New Study Shows White River Ash As Far Away As Europe
Over one thousand years ago, a volcano erupted on the Yukon-Alaska border leaving behind White River Ash on a massive area of the region. However, a recent study shows that the affected area may have been even larger.
The eruption in question took place in 850 AD at Mount Churchill in southeastern Alaska. The original theory was the ash produced by that eruption covered 1,000 kilometers, however, researchers have now found that the area is far more expansive.
Geoscientist Britta Jensen is the lead author of the study “Transatlantic distribution of the Alaska White River Ash.” She has worked in Canada and Alaska for many years and says she came upon the White River Ash topic by accident.

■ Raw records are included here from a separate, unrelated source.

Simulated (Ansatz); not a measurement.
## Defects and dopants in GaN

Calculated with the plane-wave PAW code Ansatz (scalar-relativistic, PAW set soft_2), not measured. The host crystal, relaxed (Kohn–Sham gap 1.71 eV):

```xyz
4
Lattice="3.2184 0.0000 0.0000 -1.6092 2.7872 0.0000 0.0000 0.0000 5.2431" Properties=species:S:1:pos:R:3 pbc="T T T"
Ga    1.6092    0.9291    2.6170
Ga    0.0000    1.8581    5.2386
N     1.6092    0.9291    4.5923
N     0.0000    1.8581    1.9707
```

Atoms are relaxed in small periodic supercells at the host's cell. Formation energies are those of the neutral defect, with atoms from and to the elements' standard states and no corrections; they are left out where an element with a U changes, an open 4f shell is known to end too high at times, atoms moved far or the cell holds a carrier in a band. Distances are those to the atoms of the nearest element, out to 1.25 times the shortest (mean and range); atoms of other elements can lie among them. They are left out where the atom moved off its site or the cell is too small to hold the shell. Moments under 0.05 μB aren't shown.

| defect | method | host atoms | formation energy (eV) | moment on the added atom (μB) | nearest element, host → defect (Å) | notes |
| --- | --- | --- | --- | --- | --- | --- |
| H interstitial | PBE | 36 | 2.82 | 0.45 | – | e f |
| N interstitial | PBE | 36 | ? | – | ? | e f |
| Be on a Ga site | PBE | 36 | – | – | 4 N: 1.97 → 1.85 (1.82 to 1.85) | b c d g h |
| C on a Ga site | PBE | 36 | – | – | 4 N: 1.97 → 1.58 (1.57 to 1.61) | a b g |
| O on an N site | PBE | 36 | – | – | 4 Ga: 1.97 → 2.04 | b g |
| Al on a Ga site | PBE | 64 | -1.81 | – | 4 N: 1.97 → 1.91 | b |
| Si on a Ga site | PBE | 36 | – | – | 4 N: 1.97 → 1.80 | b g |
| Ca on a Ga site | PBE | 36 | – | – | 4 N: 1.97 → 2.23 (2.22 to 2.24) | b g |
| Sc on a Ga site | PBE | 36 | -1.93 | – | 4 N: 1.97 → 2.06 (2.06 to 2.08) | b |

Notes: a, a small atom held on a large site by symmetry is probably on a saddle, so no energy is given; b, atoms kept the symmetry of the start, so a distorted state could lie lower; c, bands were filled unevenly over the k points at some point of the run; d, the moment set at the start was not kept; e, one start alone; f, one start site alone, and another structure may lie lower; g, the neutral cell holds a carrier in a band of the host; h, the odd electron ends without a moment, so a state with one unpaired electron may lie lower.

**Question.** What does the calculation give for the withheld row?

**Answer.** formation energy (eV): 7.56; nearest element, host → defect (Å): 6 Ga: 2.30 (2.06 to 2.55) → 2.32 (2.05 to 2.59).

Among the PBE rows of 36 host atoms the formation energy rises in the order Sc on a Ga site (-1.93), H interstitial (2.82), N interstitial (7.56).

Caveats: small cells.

“Few years ago, we went to the American Geophysical Union fall meeting, and I saw a talk by someone who had been working in Europe and they had just done a project in Newfoundland on the east coast of Canada and they had found these microscopic beds of ash. And he found that they actually had records of quite a few ash beds in Newfoundland, which was a bit surprising for us because we didn’t expect that that many would travel that far. And they were having trouble identifying them because they were coming over from Europe and they didn’t really know our local records and it looked like everything that was going to Newfoundland was coming from the West.”
Jensen says the researchers began comparing samples of the White River Ash to see if the samples found in Newfoundland matched those in Alaska-- they did. The samples also matched some ash beds in Europe. She says they found White River ash particles as far as 7,000 kilometers away from the volcano.
Geologists use volcanic ash beds and geological records for two things.
“One is that every volcanic ash that erupts because the dynamics in the magna chamber in a volcano are so varied that every time it erupts the chemical composition of the ash is unique. So we can actually chemically finger print an ash bed and once we’ve chemically finger printed an ash bed we can identify it where ever we find it. And if we know how old the ash bed that means we can tell how old whatever we are looking at is, whether it’s dirt or some kind of climate record. We use these ash beds to essentially date our geological sequences and then also to correlate them to one another.”
However, Jensen says the public at large can learn more about the hazards of volcanoes from this new study. She says if a volcano erupted ash today at the same level as the one she studied, there would be massive consequences that didn’t exist in 850 AD.
“For people who are close to the volcanoes, the ash is mostly glass. So it’s very dangerous in terms of inhalation, it’s bad for your lungs obviously you don’t want to inhale glass shards, and it’s bad for any infrastructure. Once it gets into the sky, it’s a hazard to jet planes because the jet engines can suck the ash in and what happens is the jet engines are really hot and it can actually melt it again and then it refreezes in the engine and it can cut them out.”
The Icelandic ash cloud in 2010 cost the aviation industry $7.3 billion in damages and lost revenues. That eruption closed European airspace for five days was smaller than the ash spread that Jansen studied. Eruptions like the one that produced White River ash occur once every 100 years on average and could cause massive damage to global air travel.